BLOOMFIELD HILLS, MICH. (AP) - No hidden treasures. That was the primary goal during a two-year, $22 million restoration and expansion of the Cranbrook Art Museum aimed at enlivening the collection and inspiring new artists.
The contemporary art museum north of Detroit plans to reopen Friday after a complete renovation of its building, designed by famed architects Eliel and Eero Saarinen, on the 320-acre campus of the century-old Cranbrook Educational Community. A new Collections Wing makes more accessible the museum’s permanent collection of about 6,000 works of art, architecture and design, including rarely seen works by Ray Lichtenstein and Andy Warhol.
“We’re trying to make visible what is normally invisible within the museum,” said museum director Gregory Wittkopp. “This is about storing and preserving a great collection. However, then how do you layer onto that an educational mission? There’s a reason why other institutions in the world … don’t really want to go in this direction.
“We, being at the heart of an educational community here, decided, `Let’s look at that challenge. Is there a way we can do both?’” he said.
How that design challenge became a tangible reality is apparent when visitors move from the lower level of the museum through a sliding, curved, stainless steel door _ a nod to the Saarinens’ special attention to thresholds and creating no two doors alike _ into the Collections Wing and its glassed-in vaults.
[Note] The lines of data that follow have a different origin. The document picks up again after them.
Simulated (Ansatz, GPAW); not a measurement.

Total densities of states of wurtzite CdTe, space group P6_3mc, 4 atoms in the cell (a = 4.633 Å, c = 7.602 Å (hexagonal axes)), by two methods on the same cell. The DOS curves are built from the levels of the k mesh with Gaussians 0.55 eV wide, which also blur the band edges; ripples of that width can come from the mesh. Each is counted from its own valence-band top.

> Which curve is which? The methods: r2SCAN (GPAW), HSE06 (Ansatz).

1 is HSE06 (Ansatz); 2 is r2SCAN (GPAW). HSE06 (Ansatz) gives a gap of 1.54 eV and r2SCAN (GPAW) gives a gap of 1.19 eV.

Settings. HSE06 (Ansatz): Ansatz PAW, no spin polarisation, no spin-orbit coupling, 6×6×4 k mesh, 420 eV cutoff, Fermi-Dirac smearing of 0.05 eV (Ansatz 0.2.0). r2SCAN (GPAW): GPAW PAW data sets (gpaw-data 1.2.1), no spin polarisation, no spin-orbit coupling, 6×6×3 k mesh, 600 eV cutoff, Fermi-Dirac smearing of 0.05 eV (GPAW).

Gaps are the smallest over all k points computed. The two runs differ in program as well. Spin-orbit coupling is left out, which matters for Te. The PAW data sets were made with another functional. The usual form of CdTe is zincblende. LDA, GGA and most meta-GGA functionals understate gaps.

The new 20,000-square-foot wing includes rooms for storing ceramics and studying prints. Just outside the print study room is a Seminar Room where instructors from Cranbrook’s K-12 private school, its Institute of Science and its Academy of Art can teach with objects or bring small groups into the vaults for closer examination.
Still, “the most sacred of sacred places,” Wittkopp said, is the main vault on the three-level wing’s top level. It contains the museum’s collection of furniture design focusing on chairs by Harry Bertoia, Charles and Ray Eames and others, and the museum’s painting collection on custom-designed vertical racks. By pulling out two sliding racks, for example, he said “all of our works from the Op-Art movement can be accessible for conversation.”
One of the most exciting examples for Wittkopp is the new pull-out rack for a rare, four-paneled modular painting by Roy Lichtenstein. In the decade or so since the painting was donated, he said it’s been on display in a gallery twice, but now it’s available for viewing on a rack that also includes a portrait of soccer legend Pele by Lichtenstein’s friend Andy Warhol.
The Andy Warhol Foundation also donated 150 of the artist’s photographs to Cranbrook, which are easily accessible on shelves in the print study room. They were given with the stipulation that a substantial part of the collection must be on display every 10 years _ common language in contracts that Cranbrook Art Museum officials say becomes much easier to honor with the expansion.
Museum officials envision developing programs that will take place in the vaults.
“In most museums, 95 percent of collections are never seen,” said Reed Kroloff, director of the Cranbrook Academy of Art and Art Museum.
Underscoring the museum’s mission to curate and educate, its first post-renovation exhibition is called, “No Object is an Island: New Dialogues with the Cranbrook Collection.” It pairs the work of 50 contemporary artists and designers with 50 pieces from Cranbrook’s permanent collection of 20th- and 21st-century design. One pairing inspired by the natural world: a “soundsuit” by Chicago-based artist Nick Cave and a tapestry by Arts and Crafts master May Morris.
“Most museums bring out 100 of their best works and call it a day,” Wittkopp said. “What we wanted to do was show our collection is most valuable when it’s continuing to inspire a new generation of artists.”
The renovation was one of several projects made possible by a recently completed $181 million fundraising campaign. The Academy of Art and Art Museum raised about $46 million of the total for various purposes.
The museum is part of the Cranbrook Academy of Art, a community of artists-in-residence and graduate students founded by newspaper magnate George Gough Booth and his wife Ellen Scripps Booth.